I wouldn't want Michigan to get in with 2 losses. Never in the history of ever have 2 loss teams been considered eligible for a national championship. And rightfully so.
You're argument is "I don't want to play hard games because we might lose."
That's the epitome of anti-competitive cowardice. Harbaugh would be ashamed of you. I'd rather play a tough schedule, lose twice and get in the New Year's 6 than play a weak schedule and get exposed in the playoff.
A win in a New Year's 6 bowl is better than an uncompetitive loss in the first round of the playoff. 100%.
But that's my whole point. 2 losses get you boned. Unless you're a 2 loss SEC team I imagine. Stanford was the best example of this in recent memory. TCU got boned because their conference (Texas) was stupid and forwent a conference championship team. Stanford played 9 conference games plus a conference championship game. Went on the road to a B1G school that won 10 games and lost. Their second loss was to Oregon when they actually had Vernon Adams. They played a really tough schedule, and played well, and had a lot of great results. And their reward? Left out of the playoff in favor of a worse MSU team who fluked into 3 wins.

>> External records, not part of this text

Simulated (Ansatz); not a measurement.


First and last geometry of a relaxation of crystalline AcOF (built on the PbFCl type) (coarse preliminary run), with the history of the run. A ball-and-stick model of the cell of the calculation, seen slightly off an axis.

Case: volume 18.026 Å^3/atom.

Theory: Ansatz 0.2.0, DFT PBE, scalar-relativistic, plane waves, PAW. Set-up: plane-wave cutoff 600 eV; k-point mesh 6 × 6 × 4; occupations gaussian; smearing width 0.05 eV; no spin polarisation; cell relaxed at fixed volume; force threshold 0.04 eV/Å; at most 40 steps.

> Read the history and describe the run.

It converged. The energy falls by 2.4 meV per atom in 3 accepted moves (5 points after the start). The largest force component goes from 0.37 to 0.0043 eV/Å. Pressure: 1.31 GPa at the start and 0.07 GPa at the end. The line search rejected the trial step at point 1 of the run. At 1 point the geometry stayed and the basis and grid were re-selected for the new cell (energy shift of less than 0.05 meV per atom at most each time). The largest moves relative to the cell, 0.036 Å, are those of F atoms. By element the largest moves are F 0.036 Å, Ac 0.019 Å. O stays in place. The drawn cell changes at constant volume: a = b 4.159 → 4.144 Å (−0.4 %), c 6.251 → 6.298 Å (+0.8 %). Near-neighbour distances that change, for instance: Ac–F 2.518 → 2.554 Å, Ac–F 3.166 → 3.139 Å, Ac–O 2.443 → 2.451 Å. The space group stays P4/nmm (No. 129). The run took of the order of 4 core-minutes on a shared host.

So when everyone talks about SOS being important, I'm not hearing it. All that matters is that you don't lose more than 1 game and you win your conferece (unless your the SEC). That's apparently ALL that matters. We as fans like to see great games between great teams, but if you want your team to have the best chance of making the playoffs, just do what OSU does under Meyer: play no difficult non-cons and get your 1-2 feathers in the cap during the conference season. They learned their lesson duing the Tressel era when they scheduled truely difficult non-con games a few times that they didn't pull out and it cost them a shot at the championship early. To make the playoffs give yourself the easiest road possible.
OSU under Tressel played in the BCS championship 3 times (2002, 2006, 2007), winning once (2002).
They had three seasons with losses to tough non-conference opponents (2005 v #2 Texas, 2008 v #1 USC, 2009 v #3 USC).
In 2005 OSU also lost to PSU. Undefeated Texas played undefeated USC in the NC game, so OSU would not have played anyway, since they had a conference loss.
2008 OSU lost to PSU and split the B1G title. It's debateable that OSU would have been selected ahead of the other one loss teams, since PSU would have the tie breaker. (This is the season that PSU, Texas, Texas Tech, Oklahoma, Alambama and Florida had one loss. OK lost to Florida in the championship game.
2009 OSU lost a conference game to Purdue (Danny Hope's first year). Alabama and Texas were undefeated and met in the championship game.
In conclusion, the early season losses appear to have no impact on OSU's chances of making the championship game during the Tressel era.